Index this like a[1] ... a[4]. All indexing in R is base-one. Note that no error is thrown if you try to access a[0]; it always returns an atomic vector of the same type but of length zero, written like numeric(0). Unaccountably, nobody's in jail for that decision, yet. Indexing past the end of the array, by contrast, yields NA. Assigning past the end of the vector (i.e. a[10] <- 5) works and extends the vector, filling with NA. (To get an zero-filled vector of a particular length and type to start with, write something like a <- integer(42).)

numeric(0) has undefined truth value, and testing it raises an error:

> if(numeric(0)) { print("Truth!"); } else {print("Folly.");}
Error in if (numeric(0)) { : argument is of length zero

Kinds of atomic vectors

logical (contains TRUE, FALSE, NA)
integer
double (real is a deprecated alias)
complex (as in complex numbers; write as 0+0i)
character (pronounced "string" -- see next section)
raw (for bitstreams; printed in hex by default. Logical operators magically operate bitwise on these.)

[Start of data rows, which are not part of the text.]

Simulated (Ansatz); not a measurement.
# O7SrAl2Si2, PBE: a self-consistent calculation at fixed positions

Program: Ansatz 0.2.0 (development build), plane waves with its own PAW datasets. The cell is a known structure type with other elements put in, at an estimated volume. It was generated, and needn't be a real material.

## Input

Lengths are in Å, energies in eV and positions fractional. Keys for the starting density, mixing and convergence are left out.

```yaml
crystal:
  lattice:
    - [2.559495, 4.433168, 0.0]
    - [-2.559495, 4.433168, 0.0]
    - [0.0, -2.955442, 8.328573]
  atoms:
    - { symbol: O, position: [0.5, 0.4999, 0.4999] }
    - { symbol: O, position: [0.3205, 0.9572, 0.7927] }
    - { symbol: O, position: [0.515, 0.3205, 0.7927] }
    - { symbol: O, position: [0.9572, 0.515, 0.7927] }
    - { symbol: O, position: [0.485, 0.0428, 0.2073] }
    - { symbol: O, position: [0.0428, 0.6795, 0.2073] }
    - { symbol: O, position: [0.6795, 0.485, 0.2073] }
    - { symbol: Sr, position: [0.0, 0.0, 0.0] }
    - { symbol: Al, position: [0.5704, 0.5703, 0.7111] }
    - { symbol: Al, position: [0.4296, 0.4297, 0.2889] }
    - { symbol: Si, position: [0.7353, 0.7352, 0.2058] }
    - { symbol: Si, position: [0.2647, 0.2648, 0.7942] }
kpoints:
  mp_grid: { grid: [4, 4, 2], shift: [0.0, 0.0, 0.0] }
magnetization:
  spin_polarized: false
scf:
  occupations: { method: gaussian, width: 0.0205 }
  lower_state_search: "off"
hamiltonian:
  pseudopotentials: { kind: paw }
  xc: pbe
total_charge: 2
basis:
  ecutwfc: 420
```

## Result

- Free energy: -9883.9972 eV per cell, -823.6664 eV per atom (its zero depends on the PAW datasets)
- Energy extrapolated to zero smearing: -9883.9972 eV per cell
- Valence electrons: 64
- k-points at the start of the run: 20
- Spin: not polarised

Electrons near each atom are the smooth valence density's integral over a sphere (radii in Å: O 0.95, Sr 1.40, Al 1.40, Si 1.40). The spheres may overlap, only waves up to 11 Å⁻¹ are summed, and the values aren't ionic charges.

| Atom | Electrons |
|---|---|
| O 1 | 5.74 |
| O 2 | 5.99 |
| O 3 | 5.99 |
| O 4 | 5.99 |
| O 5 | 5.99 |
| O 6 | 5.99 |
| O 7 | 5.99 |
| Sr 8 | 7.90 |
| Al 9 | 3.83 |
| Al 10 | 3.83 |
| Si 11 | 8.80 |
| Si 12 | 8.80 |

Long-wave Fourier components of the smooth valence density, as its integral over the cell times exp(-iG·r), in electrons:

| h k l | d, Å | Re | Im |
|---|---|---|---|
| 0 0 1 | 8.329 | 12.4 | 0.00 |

Integer and double atomic vectors are both numeric atomic vectors, i.e. is.numeric(x) is TRUE. Complex atomic vectors, duh???, are not numeric.

If you ask for a numeric vector using numeric(42) or as.numeric(x), you will get a double vector. A perfect R-ism is that if you ask for a single vector, you'll still get a double-precision float vector, though it will have a flag set so that it will be passed into C APIs as single-width floats instead of doubles. There is no single-precision storage type in R.

Check the type of your vector with typeof(x), which returns a string.

A potential source of mischief is that if you try to place a value of a particular type into an atomic vector of a different type, R will—silently, natch—recast either the value you are trying to add or the entire vector (!) to the more permissive type. Witness:

> a <- c(1L, 2L, 3L); typeof(a)
[1] "integer"
> a[1] = 2; typeof(a)
[1] "double"
> a[1] = '2'; typeof(a)
[1] "character"

Dealing with strings

When you see "character atomic vector" you should think "string atomic vector." length('foo bar') yields 1 because you have created a character atomic vector of length one, containing the character value 'foo bar'. (Yes. I know.) length(c('to be', 'or not', 'to be')) is 3.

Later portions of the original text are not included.